Elsa’s heritage alive in Meru National Park

Elsa's grave at Meru National Park. (Photo: Jeckonia Otieno)

Meru National Park is one of the country’s biggest parks and is known for rehabilitation of elephants from other parks and reserves.

The park is home to lions and is key to activism on protection of the big cats. This heritage was founded on the movie, Born Free which was about a lioness named Elsa.

The movie remains a heritage of the park after two actors Virginia McKenna and Bill Travers sought to relive the life of George and Joy Adamson, a couple who lived in the park.

The Adamsons’ life is remembered mostly due to the fame attached to Elsa who was brought home, alongside two other lions, by George after he killed their mother in self defence.

At the border between Meru and Tharaka Nithi counties, along a river bank, lies Elsa’s grave. It has inspired so much interest in conservation of lions in the park and beyond.
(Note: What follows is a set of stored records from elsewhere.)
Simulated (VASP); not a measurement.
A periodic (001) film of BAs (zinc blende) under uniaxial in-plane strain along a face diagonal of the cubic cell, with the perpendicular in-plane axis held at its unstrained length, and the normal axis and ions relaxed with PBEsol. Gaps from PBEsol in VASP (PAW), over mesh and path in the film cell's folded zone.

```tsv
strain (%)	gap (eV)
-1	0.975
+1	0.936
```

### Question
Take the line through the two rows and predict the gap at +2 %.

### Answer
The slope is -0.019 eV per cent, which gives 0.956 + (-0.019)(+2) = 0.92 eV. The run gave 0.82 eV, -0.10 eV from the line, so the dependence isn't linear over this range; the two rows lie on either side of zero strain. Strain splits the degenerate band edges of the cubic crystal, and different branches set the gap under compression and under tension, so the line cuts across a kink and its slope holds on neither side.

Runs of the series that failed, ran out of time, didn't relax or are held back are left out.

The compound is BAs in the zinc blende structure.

Elsa lived in the park between 1956 and 1961 and George would take a walk with her together with other lions. This dalliance with lions helped change many people’s perspective about lions and the need to conserve them.

A few years ago, before a fence was erected around the park to prevent human-wildlife conflict, elephants would go to give birth at the Ngaya Forest but population explosion and development around the park stopped this.

The park has a wide variety of birds including the marabou storks which are important in cleaning what other carnivores have left behind. They are in the cleaning ministry with hyenas which are so many that we kept bumping in to them when we were conducting a census of lions.

The exercise was being conducted by Kenya Wildlife Service rangers and officers from the Born Free Foundation, an animal Charity that Bill Travers and Virginia McKenna started.

Meru National Park has several steams running through it, and their waters are clean because they are not polluted by humans.

If you go on a game drive in the afternoons, you are likely to spot browsers such as antelopes, dikdiks and gazelles but not carnivores because they hunt at night. There are also baboons, monkeys and foxes.

The park has a rhino sanctuary which also houses buffaloes. If you want to see more animals, you can cross over to the Kora and Mwingi National Reserves. There are accommodation facilities in and around the park.